I've got orientation at a new ceramics studio today and I'm so scared to jinx it by being too positive. I'm really excited. It seems like a good fit for me and the people seem nice. I guess I'm just afraid of having high expectations. Like I don't want to get myself thinking it's gonna be so fun and I'm gonna make work again finally and make new friends and then be disappointed. Is that wrong to feel that way?
I haven't done ceramics in Years now but prior to this it was always in a classroom setting with assignments and presentations and essays. I think I've grown a lot since then though and I've really worked on my social skills (watch me screw up the first impression anyways)
I've always felt a little bit judged or othered by ceramicists and I'm not really sure why. It's the same way I feel speaking with most people in artistic mediums. Do they discount my work because I'm talented? Do they walk on eggshells because my work is bad? I feel so much anxiety and paranoia in the presence of other artists, and I think that I really shoot myself in the foot with that attitude.

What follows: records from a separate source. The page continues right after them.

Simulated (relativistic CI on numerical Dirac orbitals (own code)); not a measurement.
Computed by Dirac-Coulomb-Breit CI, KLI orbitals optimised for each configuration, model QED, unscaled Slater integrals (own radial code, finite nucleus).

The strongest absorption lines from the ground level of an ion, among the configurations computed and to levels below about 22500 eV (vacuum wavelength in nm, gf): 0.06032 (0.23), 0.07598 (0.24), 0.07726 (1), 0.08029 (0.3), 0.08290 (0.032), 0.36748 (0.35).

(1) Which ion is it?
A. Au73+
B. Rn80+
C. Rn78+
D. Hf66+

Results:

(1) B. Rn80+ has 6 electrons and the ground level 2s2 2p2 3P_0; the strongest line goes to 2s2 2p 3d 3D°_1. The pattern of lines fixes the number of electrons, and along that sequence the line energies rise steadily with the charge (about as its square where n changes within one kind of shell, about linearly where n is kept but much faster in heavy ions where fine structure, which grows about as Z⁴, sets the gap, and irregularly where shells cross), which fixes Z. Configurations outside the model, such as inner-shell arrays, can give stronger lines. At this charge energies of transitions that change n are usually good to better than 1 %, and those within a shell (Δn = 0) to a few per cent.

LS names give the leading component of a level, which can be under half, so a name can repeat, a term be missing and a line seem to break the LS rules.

I learned a lot by starting a local band with my brother and a friend, how to network, how to talk to people I don't like, how to put on a face that other people can be accepting of. I think because of that experience I understand myself better and maybe that makes it easier for other people to understand me. Moving from Ventura to LA has really helped with that change as well.
I feel accepted here. I feel like I can comfortably stand out or be just another face in the crowd. I feel at home, and I feel like myself.
I think I just have to trust that potters tend to be kind down to earth people. Clay calms you and puts you in touch with yourself in ways that music and painting don't. I hope that this develops into a new chapter in my life and not just something I did for a little while and then forgot about.